Hi Bishakha,
Pardon my forking the thread here.
I have previously asked about having more transparency and openness for WMF Board meetings. From my skimming of Board minutes, it's difficult to perceive what level of diligence is being done by the Board. I realize that corporate notetaking practices sometimes suggest summarizing discussions in meeting minutes as "discussion about X" rather than listing detailed questions. I would encourage more detail and transparency about Board deliberations, along the lines of what is being done for departmental quarterly reviews (which I greatly appreciate).
James' and others' points about the WMF Board's role being about high-level strategic direction are well taken. I realize that the Board has limited capacity to manage the organization, as do all the levels of management in the organization. Even at the strategic level, I would hope to see more Board transparency about deliberations for major decisions, which would in turn give everyone in this quasi-democratic movement more visibility into the Board's thinking and more confidence (I hope) that the Board is providing sound leadership on behalf of the community.
How to reconcile the need for more transparency with the need to have frank discussions is a difficult question. I would suggest that the Board take a look at our laws in Washington State regarding open meetings for governmental organizations, and the exceptions to open meetings laws. Overall, I think we do pretty well here at having civil, frank discussions in public most of the time. I have a lot of faith in the goodness of democratic processes, and I believe that a quasi-democratic system is the only viable way for a crowdsourced project like Wikipedia to succeed and to thrive.
I suggest that WMF Board transparency, roles and composition would be good subjects for discussion at the upcoming Wikimedia Conference. I hope that current serving Board members would be willing to have that discussion there in person. I'm sure that at least a few other attendees would be interested in participating, and it might be possible to arrange remote participation as well via live IRC interactions similar to what is done for WMF metrics meetings.
Thank you very much,
Pine
On Fri, Mar 13, 2015 at 10:49 PM, Bishakha Datta bishakhadatta@gmail.com wrote: On Sat, Mar 14, 2015 at 12:34 AM, Pine W wiki.pine@gmail.com wrote:
I'm generally supportive of this legal action, but I am troubled by this statement:
"I trust our legal team to make decisions about what legal actions to participate in."

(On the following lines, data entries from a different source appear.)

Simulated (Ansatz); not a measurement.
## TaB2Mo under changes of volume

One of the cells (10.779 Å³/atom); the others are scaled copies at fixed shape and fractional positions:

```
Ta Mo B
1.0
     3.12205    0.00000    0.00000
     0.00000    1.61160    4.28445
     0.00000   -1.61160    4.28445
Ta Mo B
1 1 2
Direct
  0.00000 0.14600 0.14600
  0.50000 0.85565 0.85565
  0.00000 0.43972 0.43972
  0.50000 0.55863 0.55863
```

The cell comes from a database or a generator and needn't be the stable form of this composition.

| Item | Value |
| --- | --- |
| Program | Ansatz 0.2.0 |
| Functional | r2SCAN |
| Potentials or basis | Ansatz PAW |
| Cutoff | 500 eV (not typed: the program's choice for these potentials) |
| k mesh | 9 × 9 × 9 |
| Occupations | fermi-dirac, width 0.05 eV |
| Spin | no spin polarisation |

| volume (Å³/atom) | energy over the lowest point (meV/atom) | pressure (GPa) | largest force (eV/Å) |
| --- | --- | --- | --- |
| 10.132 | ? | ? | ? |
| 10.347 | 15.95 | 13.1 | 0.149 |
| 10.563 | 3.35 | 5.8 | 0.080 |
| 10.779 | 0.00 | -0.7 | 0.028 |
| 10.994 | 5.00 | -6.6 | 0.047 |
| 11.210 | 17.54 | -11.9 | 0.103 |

...WMF needs an activist board. All of the guidance that I read about boards in general says that good boards do due diligance, and I would encourage the WMF board to be proactive and ask tough questions. This can be done while maintaining a positive and respectful atmosphere.
Dear Pine,
As a recently-retired board member, I want to briefly chime in here. Apologies for dragging this thread off-course from the announcement.
There seems to be an assumption that board members don't ask good questions unless they are 'activists' - that is simply not true of any board I'm on, and most certainly not of the WMF board. To combine this with James' email replying to yours, 'providing oversight', 'strategic direction' and 'doing due diligence' often means asking the right questions, including 'tough' questions - at board meetings or via email, but not publicly.
Over the last five years, we've seen greater and greater clarity in separating board and staff roles at the WMF - that's a good thing that most organizations need to do as they mature, and helps both the board and the staff do what they should be doing, instead of getting their roles mixed up.